Matthew Williams, 30, of Devizes, Wiltshire, was fined 100 by magistrates in November 2000 after admitting damaging a farmer's crops near Marlborough, Wiltshire.

He successfully proved it was possible to create a seven-pointed star, but was prosecuted after publishing the results on the internet.

Mr Williams has now made the film revealing crop circle creators' secrets and experiences.


Just because it doesn't sit in a gallery doesn't mean it's not art - it's a living sculpture


Matthew Williams

The three-hour film - Circle Makers - interviews 11 experts who have created hundreds of circles using posts, tapes, planks and ropes, rollers and computer-generated designs.

The crop circle community is divided. "Plankers" such as Mr Williams, who say they are all man-made.

Others insistent the circles are the work of paranormal, alien or unknown forces.

Video editor and computer programmer Mr Williams said he made the film because he was frustrated by the constant focus on outlandish theories to explain the circles.

Increasing rivalry

"The people that make them are the real phenomena," he said.

There is increasing rivalry between the circle makers to produce ever more complex, intricate patterns.

Mel Gibson in Signs
Signs has renewed interest in crop circles

And some groups have been commissioned to produce commercial work for companies such as Weetabix and mobile phone firm Orange.

Although Mr Williams believes crop circles are a significant piece of public art, he understands people's need to attach a more spiritual meaning.

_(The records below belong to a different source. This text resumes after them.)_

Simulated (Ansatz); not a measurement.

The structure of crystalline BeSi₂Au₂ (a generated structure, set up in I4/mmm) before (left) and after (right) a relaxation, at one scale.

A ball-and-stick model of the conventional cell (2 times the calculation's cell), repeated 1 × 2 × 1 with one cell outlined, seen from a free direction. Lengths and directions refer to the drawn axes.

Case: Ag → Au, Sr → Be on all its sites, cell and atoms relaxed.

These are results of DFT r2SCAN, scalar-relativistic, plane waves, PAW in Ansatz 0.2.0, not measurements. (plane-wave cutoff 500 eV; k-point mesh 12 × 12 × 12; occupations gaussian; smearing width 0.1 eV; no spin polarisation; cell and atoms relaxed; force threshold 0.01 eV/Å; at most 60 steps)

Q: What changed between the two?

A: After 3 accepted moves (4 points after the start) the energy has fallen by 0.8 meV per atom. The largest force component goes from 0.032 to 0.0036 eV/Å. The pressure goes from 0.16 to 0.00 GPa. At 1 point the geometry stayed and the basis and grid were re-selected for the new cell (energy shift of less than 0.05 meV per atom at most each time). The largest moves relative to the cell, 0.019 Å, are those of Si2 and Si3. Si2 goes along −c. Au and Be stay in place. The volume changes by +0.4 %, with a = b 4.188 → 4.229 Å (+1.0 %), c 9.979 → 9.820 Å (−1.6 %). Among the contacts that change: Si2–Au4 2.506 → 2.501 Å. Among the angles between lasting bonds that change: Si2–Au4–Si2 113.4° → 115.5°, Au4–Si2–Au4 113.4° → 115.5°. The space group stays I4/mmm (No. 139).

"Just because it doesn't sit in a gallery doesn't mean it's not art, it's a living sculpture - but for some people it forms a temporary religious site.

"It tells you a lot about religion and belief, how these cults are created.

"Some people get very angry when you tell them, because they really want to believe.

"And films, like Signs out at the moment, reinforce that," he said.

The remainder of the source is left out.